As a professional lurker and a member of the Charter Commission, I feel I
need to respond to the barrage of complaints concerning the Redistricting
Commission's work. Two words: Get Involved! There are vacancies on the
Charter Commission which need to be filled by Chief Judge Kevin Burke. The
Charter Commission is now considering a major rewrite of the City Charter.
Issues to be addressed include the appointment process for the Redistricting
Commission and city department heads(i.e. Police Chief). I would also
encourage list members to continue to discuss changes they would like to see
in the City Charter. We need you to volunteer and continue to give us your
input.

Dan Boivin
Fulton, Ward 13(or Edina east according to my north side friends)


From: "David Brauer" <[EMAIL PROTECTED]>
To: "Mpls list" <[EMAIL PROTECTED]>
Subject: RE: [Mpls] Fat lotta good testifying does ya
Date: Sat, 13 Apr 2002 07:33:03 -0500

First, thanks also go to Vic Thorstenson for his work on the NAACP plan.

Tim Connolly mentioned how hard it was for non-geeks to grapple with
this (one of my best friends on the list deleted every single
redistricting post, not wanting to cling to a steep learning curve). Vic
took his considerable skills to a community organization to expand the
circle of knowledge. That's an impressive thing. He also educated me and
I'm sure others out there.

So now I and two-thirds of my Kingfield neighbors are in Ward 8 - our
neighborhood is among those split and for good measure isolated with a
ward that is 85 percent east-of-the-highway. It's interesting that Wards
13 and 11 lost population, and thus needed to grow size-wise, yet
somehow Ward 8 *expanded* its sliver west of the highway.

Congrats to Downtown - a newly recognized community of interest.
Apparently, southwest Minneapolis does not have quite the same cachet.

Oh well; after being depressed about not being in a ward oriented toward
southwest - as I believe most southwest-school-attending, Southwest
Journal-reading, Uptown-shopping, 5th Precinct-policed, Lake
Harriet-jogging residents of Kingfield are - I'm enough of a
rationalizer to try to find the silver lining. I know embarrassingly
little about communities like Bancroft (hi Holle Brian!) and west
Powderhorn (hello Matthea Smith? Hey, on May Day; I'll now watch the
boats cross the lake that's in MY WARD). There's also the
barely-explored terrain of Bryant and Regina and Northrop. And of
course, I'll get to meet more Central people than just Eva Young in a
political context!

The highway was built as an intentional racial moat and now the
political heads have forced more of us to leap it. There's good that can
come from that.

Still, too often communities of interest were split for political
interests. The game involving us, as I understand, is that the
Republicans really wanted Wenonah Park to be in the 11th Ward - although
the question of "how many angels can dance on the head of a pin?" is
rivaled only by "how can you really create a Republican opportunity
ward?" Apparently, Ward 11 is the attempt. The Republicans get their 2
months in the sun and it affects my neighborhood for the next 10 years.

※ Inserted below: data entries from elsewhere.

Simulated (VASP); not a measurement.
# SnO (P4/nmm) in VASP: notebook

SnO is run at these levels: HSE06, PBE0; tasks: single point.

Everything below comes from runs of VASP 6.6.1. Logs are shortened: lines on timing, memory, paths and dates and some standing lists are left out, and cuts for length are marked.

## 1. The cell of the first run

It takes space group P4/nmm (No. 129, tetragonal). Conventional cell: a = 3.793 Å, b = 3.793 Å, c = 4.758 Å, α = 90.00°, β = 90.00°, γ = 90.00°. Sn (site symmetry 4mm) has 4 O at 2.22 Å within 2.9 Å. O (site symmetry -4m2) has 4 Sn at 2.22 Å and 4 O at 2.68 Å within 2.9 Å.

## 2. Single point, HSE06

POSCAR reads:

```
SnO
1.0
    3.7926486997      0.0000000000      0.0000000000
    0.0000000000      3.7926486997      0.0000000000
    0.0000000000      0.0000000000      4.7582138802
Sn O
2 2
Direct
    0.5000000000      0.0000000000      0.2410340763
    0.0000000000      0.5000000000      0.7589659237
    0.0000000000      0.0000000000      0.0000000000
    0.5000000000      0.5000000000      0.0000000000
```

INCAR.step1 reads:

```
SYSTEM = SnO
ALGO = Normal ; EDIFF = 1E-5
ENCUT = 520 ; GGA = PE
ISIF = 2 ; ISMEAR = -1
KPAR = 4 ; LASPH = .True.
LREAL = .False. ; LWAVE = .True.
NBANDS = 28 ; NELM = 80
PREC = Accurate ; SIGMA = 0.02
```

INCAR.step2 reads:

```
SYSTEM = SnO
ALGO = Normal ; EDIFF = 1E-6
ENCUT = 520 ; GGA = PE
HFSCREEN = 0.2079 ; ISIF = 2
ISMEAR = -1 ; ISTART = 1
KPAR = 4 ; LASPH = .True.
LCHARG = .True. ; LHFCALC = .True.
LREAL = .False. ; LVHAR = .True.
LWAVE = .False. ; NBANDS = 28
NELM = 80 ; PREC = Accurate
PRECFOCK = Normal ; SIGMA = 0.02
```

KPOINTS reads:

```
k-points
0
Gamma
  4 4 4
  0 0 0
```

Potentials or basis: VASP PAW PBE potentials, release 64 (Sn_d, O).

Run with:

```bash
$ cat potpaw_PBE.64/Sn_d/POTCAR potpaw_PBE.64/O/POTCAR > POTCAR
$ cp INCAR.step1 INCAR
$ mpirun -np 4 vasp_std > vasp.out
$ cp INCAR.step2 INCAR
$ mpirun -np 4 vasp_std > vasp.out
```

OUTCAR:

Because Wenonah was in 11, Scott Benson couldn't get more of Kingfield,
which he and many of we Kingfield neighbors wanted. (Why straddle the
highway in Ward 11 but not 8? Because there are at least two other
west-of-highway neighborhoods there - it's at least balanced with
communities we regularly deal with.)

Also, there was a political interest in dicing up our very staunchly DFL
neighborhood - both for Republican and Independence Party opportunity
elsewhere in Southwest but to also "southwest-ize" the 8th Ward.

My position has been if you're going to straddle the highway, balance
both sides' interest. However, the "southwest-ization" game is a craven
political one, and a far better alternative would have been to not
dilute political interests east of the highway by throwing us in there,
and not diluting our interests by doing so.

Hopefully I'm horribly wrong about such mutual dilution, but I think any
neutral observer would have to agree this is how it looks.

Some of you may be asking, "so if you're so DFL how 'come the DFL
commissioners didn't take care of you?"

Part of it is every party had to negotiate with each other and give
something. The simplest answer, though, is that none of the three DFL
Commissioners really represented us. None of them would have been seen
at a rally last fall for RT Rybak, a symbol of the "new guard" who
overwhelmingly carried our ward. Earl Pettiford and Steve Claypatch are
primarily labor-backed, and Rick Stafford - the guided missile of the
inside game - was hired by the DFL council members to protect their jobs
(nine out of 10 aint bad, Rick!).

That's politics - they were picked and all fiercely protected their
constituencies. It's just that some constituencies fell in-between the
cracks, and others were over-represented.

(To be fair, Rick did keep me in the loop on what was happening with
Kingfield, though we were always mostly in 8. I also know he fought hard
not to reduce Ward 8's minority percentage, which held at 60 percent
after dipping to 51 percent in the tentative plan.)

This showed me you have to pay attention to the whole process: from the
Hennepin County Chief Judge who appoints the Charter Commission who
appoints the Redistricting Commission who determines your council fate.
If those parts aren't attuned in a way that represent a broad swath of
the public, you're going to get a result that doesn't.

A final political observation: I came away from the redistricting
commission meeting feeling that the DFL continues to push
African-Americans into the arms of the Green Party.

Now, I've been around the block enough to know one can't assume the
NAACP speaks for the black citizen on the street, just as other
political organizations often don't. But it was impossible to miss the
black anger at a redistricting plan that the DFL helped cobble together
and the Greens eschewed.

I'm agnostic (professionally and personally) on the
one-ward-for-Downtown question; however, getting the Jordan neighborhood
out of Barb Johnson's ward and into Natalie Johnson Lee's may not be
packing in a Voting Rights context (the 82 percent minority count gives
way to a 51 percent eligible-minority-voter percentage, which some claim
is enough to torpedo such a claim) but seems to be in the moral sense.

If you read this far, thanks for letting me disgorge. Despite whatever
happened here, we need to keep working toward open, understandable
processes and transparent government. I learned a lot from this that I
hope will help me do that better in the future.